I imagine that something like that is what Phelps fears in the afterlife should gay marriage achieve equality. There’s no way that image or one like it should enter a theological discourse where it’s not taken as imbecilic. Yet, it seems that the primary opposition to Fukitor is that people are going to take it too seriously, that its macho-chauvinistic worldview isn’t sufficiently ludicrous to simply point at it and laugh. (Like a censor, the critic is, of course, quite capable of not being swayed by the dangerous message he perceives. The problem is, you know, other people who don’t possess the critic’s cultural analytic skills.) Some of the response over at TCJ reminded me of those critics of Paul Verhoeven’s Starship Troopers who pointed out the Nazi-like uniforms worn by its heroes as evidence for the film’s fascism. With a style that hardly could be called delicate or nuanced (or so I thought), he both delivered on the entertaining genocidal slaughter of a highly evolved alien insect species while pointing out that it was genocide we spectators were enjoying. Karns’ extremism is doing something similar: Fukitor’s diegeses take place within a particular sort of mindset — a souped up, more explicitly rendered version of 70s and 80s action film heroics and grindhouse terror. It finds enjoyment there in the same way one might be entertained by the xenophobic worldview of Chuck Norris’ Missing in Action series, but makes it all sufficiently extreme that only a true psychopath could ever find it a plausible expression of otherness. Here’s an example of heroic victory (against the Viet Cong) from the comic:
Fukitor 5, “The Green Hellion”
Having the hero become a cannibalistic war machine with one of “our boys” hiding in the back, meekly proclaiming victory with his fist raised in a feeble show of solidarity is enough to create something of a Brechtian distancing effect – at least, within me. That’s another way of saying I’m not merely going along with the literal views of the characters, nor is the story wanting me to. However, Darryl Ayo might still say (if he ever bothered to read the comic): “This isn’t subversive, this is the real thing. This is what racist caricature and hostility against nonwhites in the popular arts looks like. This is what racism looks like, served straight up.” What this fails to see is the caricature of white masculine power that pervades the comic. I can’t imagine even the staunchest white power patriarch wanting this comic to represent his worldview (just like the KKK has its rhetorical limits). Maybe Phelps is right, people need signs: “do not identify with hero,” “do not sympathize with the bigotry.” Thus, I’m going to supply some context for those who believe Fukitor entertains its ideal reader by simply presenting a shared worldview (as if this reader thinks the comic fairly presents his ideological take on existence).
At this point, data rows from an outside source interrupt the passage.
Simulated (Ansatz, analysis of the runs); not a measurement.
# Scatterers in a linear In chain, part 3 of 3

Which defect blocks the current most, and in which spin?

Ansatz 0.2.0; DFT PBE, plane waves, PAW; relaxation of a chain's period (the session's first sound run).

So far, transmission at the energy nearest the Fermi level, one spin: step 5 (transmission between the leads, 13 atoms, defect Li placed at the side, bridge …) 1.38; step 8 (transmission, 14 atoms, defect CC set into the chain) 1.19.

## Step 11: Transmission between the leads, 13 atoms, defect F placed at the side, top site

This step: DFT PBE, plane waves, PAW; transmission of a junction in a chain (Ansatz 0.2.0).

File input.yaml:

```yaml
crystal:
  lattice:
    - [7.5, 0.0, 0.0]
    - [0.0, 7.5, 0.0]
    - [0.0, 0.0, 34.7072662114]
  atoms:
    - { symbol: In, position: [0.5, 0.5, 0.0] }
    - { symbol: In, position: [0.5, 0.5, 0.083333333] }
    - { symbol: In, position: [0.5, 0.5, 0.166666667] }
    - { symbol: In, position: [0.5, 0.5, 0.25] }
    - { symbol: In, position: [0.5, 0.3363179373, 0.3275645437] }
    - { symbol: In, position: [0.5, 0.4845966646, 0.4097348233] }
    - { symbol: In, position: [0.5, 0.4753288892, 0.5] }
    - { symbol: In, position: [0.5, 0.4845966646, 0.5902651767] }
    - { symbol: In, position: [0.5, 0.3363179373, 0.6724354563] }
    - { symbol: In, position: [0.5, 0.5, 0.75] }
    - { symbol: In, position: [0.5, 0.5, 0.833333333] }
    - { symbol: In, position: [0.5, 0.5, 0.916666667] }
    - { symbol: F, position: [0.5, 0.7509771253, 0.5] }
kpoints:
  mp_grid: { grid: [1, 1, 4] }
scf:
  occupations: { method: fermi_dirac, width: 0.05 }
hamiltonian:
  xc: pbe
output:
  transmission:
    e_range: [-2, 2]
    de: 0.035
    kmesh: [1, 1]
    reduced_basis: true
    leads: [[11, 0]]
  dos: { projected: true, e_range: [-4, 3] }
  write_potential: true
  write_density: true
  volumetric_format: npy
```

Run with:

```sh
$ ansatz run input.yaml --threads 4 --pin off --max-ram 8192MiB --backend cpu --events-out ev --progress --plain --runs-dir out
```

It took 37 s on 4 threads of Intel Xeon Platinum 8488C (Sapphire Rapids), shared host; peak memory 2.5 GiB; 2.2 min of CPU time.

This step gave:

Much of the imagery in the three issues (5 through 7) that I purchased more easily serve radical feminism as misandrous stereotypes/parodies of patriarchal power than as actual reinforcement/mere reiterations of said power. Most of the examples for these stereotypes in what follows came from Judith Levine’s My Enemy, My Love. It occurred to me while reading some of that book around the same time as Fukitor that Karns shares or mocks (you decide) the same nightmarish fantasy that Andrea Dworkin, among others, has about masculinity: “Violence is male. The male is the penis; violence is the penis or the sperm ejaculated from it. What the penis can do it must do forcibly for a man to be a man.” [p. 138, Levine] Perhaps Karns’ most manifest take on this theme (if it’s possible) will be what he’s currently working on, a barbarian tale called “The Coming of Kok,” but from what I have in hand, look at this pinup scene from issue 5’s inside cover:
A demonic cabal (cf. red eyes) of white capitalists (note the business suits) is about to sacrifice a woman (with the ceremonial sword) after a masked executioner-type finishes sexually having his way with her. It’s hardly reading between the lines to find affinity between this drawing and the radically feminist conflation of capitalism and patriarchy: “to attack male supremacy […] consistently, inevitably means attacking capitalism […]” and “when you talk women’s liberation you inherently talk anti-capitalism and anti-private property.” [p. 78-9, Echols; first statement is from Redstockings’ co-founder Ellen Willis, the second from an unknown speaker at the 1968 Sandy Springs conference] Levine suggests this analysis understandably leads to misandry: “[M]an-hating remains not an action but a reaction, not a power but a subversion of power. In a patriarchal world, woman-hating is built into every institution. […] If misogyny is the Establishment, man-hating is no more than a counterculture.” [p. 18] She analyzes three overarching stereotypical categories of misandrous imagery (Infant, Betrayer and Beast), but the one that Fukitor deals in, almost exclusively, is the Beast: “Images of [which] confront the male body, its attractions and its threats. While [its subtypes] the Prick and the Pet indicate a raised eyebrow (and a raised skirt) toward “animality,” the Brute and the Killer embody women’s detestation and terror of male violence.” [p. 27]
The Brute is represented by that big, fat, white trash dude in quasi-Klan gear who’s just polished off a lot of Bud before going to town on his victim. Levine describes this subtype as “the ogre under that bridge, and his weapon is real: rape. Representing predatory, rapacious, implacable, and misogynistic sexuality, the Brute embodies what every man could do to every woman, and crucial to his efficacy as a terrorist is his penchant for disguise.” [p. 136] Those men surrounding the Brute represent another subtype, the Killer. This guy is the technocrat who avoids empathy in favor of realpolitiks, i.e., downplaying feminine characteristics in favor of masculine ones. Violence is always an abstraction, a matter of rationality. It’s as if Karns used this stuff for a script: Capitalists, not wanting to get their hands dirty, are using a loutish workingman — plying him with cheap beer — to rape a woman in service of their plutocracy. In other words, capitalism rests on a big fat underbelly of structural violence (violence that’s written into the system), and that violence is rape. If you’ve spent any time reading feminist critiques of pop culture on the web, you’ll know that the term for this emboldened allegorical message is ‘rape culture.’ Quoting Susan Brownmiller, Levine notes how sexual violence is conjoined with keeping the peace: “Man’s discovery that his genitalia could serve as a weapon to prehistoric times, along with the use of fire and the first crude stone axe. From prehistoric times to the present, I believe, rape has played a critical function. It is nothing more or less than a conscious process of intimidation by which all men keep all women in a state of fear.”
From Fukitor 6, “Dick: Vice Squad”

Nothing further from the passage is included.